Avoiding Intellectual Property Litigation
Avoiding Intellectual Property Litigation  |   |  POSTED BY: Jeff Sheldon

Intellectual property litigation can be the death knell of a startup.  Not only is the litigation costly, it distracts the company founders from operating and growing the business, and  it makes it a lot it harder (if not impossible) to raise capital.  If the litigation turns out really badly, an injunction can be issued that shuts down the business and there can be a substantial damages.

It’s impossible to completely protect a new business against an intellectual property lawsuit.  However certain steps can be taken, including:

1. Have trademark clearance searches conducted on all trademarks adopted, the name of the business, and the domain name used.

2. Have a right to use study conducted for any new products and methods.

3. Confirm ownership of all intellectual property of the business.

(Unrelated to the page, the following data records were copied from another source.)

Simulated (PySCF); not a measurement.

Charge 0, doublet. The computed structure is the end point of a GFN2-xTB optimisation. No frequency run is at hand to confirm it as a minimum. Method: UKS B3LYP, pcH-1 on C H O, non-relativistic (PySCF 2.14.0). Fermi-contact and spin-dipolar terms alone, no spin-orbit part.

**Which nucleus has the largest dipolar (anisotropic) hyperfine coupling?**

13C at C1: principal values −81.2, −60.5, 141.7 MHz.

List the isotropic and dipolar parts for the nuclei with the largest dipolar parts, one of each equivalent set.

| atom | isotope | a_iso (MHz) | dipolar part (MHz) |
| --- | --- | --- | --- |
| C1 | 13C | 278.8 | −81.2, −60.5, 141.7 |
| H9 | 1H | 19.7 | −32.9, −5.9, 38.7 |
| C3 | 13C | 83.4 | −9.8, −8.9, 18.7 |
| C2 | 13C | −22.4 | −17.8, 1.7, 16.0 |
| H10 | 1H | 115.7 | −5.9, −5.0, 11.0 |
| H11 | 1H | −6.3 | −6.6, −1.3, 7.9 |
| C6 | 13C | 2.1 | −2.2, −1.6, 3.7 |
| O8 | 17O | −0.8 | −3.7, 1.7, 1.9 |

Even if these steps are taken, litigation can still result.  The diagram below can be helpful and gives you a rough overview of what happens if litigation occurs in a Federal Court. Hopefully this graphic also provides good incentive for avoiding it. I also have a good summary that compares patents, trademarks, copyrights and trade secrets, Send me an email at info@pasadenaangels.com if you’d like a copy.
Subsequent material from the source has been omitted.